Herself

  • 23 Jan - 29 Jan, 2021
  • Mag The Weekly
  • Reviews

Phyllida Lloyd, best known for her work in the London theater scene, and especially for directing the jukebox musical Mamma Mia! and its subsequent film adaptation as well as the Meryl Streep-starring Margaret Thatcher biopic The Iron Lady, scales down her canvas with the low-key, Dublin-set drama Herself.

Lloyd's key collaborator here is Clare Dunne, starring as a working-class Dublin mother made homeless when she leaves her abusive husband. Dunne also co-wrote the screenplay, but the more impressive contribution here is definitely her performance, given the script is marbled with too many Anglo-Irish social realist clichés and stippled with melodrama.

It doesn't help that, thematically at least, Herself overlaps somewhat with Rosie, another Irish drama from 2018.

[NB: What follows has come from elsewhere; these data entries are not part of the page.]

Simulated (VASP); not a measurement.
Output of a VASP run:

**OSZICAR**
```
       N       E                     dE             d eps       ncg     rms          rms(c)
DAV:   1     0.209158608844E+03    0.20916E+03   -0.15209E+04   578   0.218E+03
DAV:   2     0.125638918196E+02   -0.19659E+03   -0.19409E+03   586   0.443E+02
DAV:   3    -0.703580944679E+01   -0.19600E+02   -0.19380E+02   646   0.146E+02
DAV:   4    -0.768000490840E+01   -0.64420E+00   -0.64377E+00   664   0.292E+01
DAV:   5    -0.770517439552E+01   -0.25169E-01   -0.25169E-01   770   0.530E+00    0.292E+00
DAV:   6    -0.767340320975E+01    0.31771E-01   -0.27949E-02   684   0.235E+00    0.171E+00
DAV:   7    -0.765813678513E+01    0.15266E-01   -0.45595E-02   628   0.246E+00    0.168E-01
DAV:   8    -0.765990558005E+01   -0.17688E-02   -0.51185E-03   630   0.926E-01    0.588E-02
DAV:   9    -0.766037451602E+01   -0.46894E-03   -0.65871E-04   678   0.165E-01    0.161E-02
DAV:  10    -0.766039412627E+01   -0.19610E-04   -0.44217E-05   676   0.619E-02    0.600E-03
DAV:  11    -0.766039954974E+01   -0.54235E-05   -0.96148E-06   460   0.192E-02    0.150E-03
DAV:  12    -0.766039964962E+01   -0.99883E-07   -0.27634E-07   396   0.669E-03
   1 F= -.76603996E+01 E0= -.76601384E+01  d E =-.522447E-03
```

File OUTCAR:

But where Rosie explored the desperation of homelessness with devastating understatement and the Kafka-esque bureaucracy that frustrates the protagonist's search for temporary accommodation each day, Herself's heroine Sandra Kelly (Dunne) discovers a more magical solution to a similar problem. When she finds herself stuck waiting for public housing for herself and her two young grade-school daughters in a hotel room paid for by the city, she decides to work around the problem by raising money to build a house from scratch with a loan from the bank and help from some friends.

Lucky for Sandra, she has some extremely generous friends. Cranky but ultimately kindly older posh lady Peggy, a widowed doctor for whom Sandra cleans house and helps out generally ever since Peggy broke her hip, is so inspired by Sandra's moxie she offers to give her a parcel of land in her own back garden big enough to take a modestly proportioned two-bedroomed cottage. Then, by some wondrous screenwriting coincidence, Sandra befriends a skilled builder, Aido, who agrees to help supervise her construction project practically for free just because he happens to know what a human turd Sandra's ex-husband Gary is. And there's that endearing moxie.

Before long, Sandra and Aido have assembled a motley crew to help with the project, one that includes Aido's adult son with Down syndrome, another mother from Sandra's daughters' school, and some friendly squatters who live with one of Sandra's co-workers at a cafe. This cheery rainbow alliance pulls together, despite a few testy moments, and Lloyd treats us to several cute musical montages as they all learn to dig foundations, pour concrete and hammer in nails straight.